With the impending release of Mountain Lion, Apple’s new version of the OS X operating system, I’ve been giving some thought to whether I’ll bother upgrading or not. I am, or at least I used to be, what many would refer to as a Mac Fanboy. I still think Apple builds the best consumer computer hardware on the planet, and, so far anyway, OS X is probably still the best desktop/laptop operating system currently available. A few years ago I would not have included the “probably” qualifier in that last sentence, but lately I’m feeling more and more disenfranchised with Apple and their litigious nature and walled garden approach to creating customer lock-in.
It’s not that I don’t like their products. I do. I have several Macs, iPads, iPhones, and Apple TVs. Walled garden or not, they build beautiful products that – for the most part – do exactly what they claim… they just work. While I don’t always approve of their proprietary attitude to the way they build their products, I understand the design goals that such a hardware and software symbiosis achieves, and I would still rather use a Mac than any other machine. However, just lately I’m feeling more and more disconnected from my “fanboyism”.

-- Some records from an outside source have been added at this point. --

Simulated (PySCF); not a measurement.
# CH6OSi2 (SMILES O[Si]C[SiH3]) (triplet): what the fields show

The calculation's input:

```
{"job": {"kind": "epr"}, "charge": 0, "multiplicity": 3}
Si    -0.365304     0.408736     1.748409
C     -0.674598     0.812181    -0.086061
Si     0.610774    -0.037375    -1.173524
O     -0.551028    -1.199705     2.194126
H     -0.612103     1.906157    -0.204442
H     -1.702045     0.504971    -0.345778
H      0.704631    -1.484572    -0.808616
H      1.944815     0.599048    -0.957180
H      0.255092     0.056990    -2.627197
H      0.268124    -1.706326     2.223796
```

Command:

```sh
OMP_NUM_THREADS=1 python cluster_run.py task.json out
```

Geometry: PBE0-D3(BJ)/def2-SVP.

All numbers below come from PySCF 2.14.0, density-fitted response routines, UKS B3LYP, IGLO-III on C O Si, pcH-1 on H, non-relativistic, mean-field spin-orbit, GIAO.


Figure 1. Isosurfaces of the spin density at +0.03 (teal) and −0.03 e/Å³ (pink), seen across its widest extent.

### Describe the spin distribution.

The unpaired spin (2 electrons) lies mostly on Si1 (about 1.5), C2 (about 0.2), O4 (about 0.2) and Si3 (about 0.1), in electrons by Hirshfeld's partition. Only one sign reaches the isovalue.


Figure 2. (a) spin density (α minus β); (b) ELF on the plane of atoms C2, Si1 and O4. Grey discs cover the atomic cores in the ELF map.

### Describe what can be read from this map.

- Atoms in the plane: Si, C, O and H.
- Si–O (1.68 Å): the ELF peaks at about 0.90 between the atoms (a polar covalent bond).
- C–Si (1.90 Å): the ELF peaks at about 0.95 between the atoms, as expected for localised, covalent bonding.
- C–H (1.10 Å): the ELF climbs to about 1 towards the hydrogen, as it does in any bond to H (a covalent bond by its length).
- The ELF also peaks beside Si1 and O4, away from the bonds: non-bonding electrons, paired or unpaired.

Maybe it’s because I had to recently downgrade my home iMac from Lion back to Snow Leopard because it was just consistently running like crap… constant hard drive spinning, excessive memory use and disk activity, and just general poor performance. Now I’m back at Snow Leopard and it runs a lot better. I admit it’s an older iMac, and maybe I never should have taken it to Lion in the first place, but the new features like full screen mode and gestural interactions were tempting me to try them so I upgraded to Lion anyway. In return I got generally sluggish performance, some weird buggy behaviours and several UI features that I thought were rather broken.
So I’m pondering what to do about Mountain Lion. Several people I know who’ve been running the Gold Master tell me it’s quite stable and runs very nicely. While I do usually like to be on the latest versions of everything, I don’t want to go back to lousy performance on a machine that is admittedly probably a little old and lacking in RAM to truly get the best out of 10.8.
But even for my much newer MacBook Pro that should be just fine to run Mountain Lion, as I read through the list of new features and benefits, I can’t say I’m feeling compelled by any of them, even at the bargain price of $19.99.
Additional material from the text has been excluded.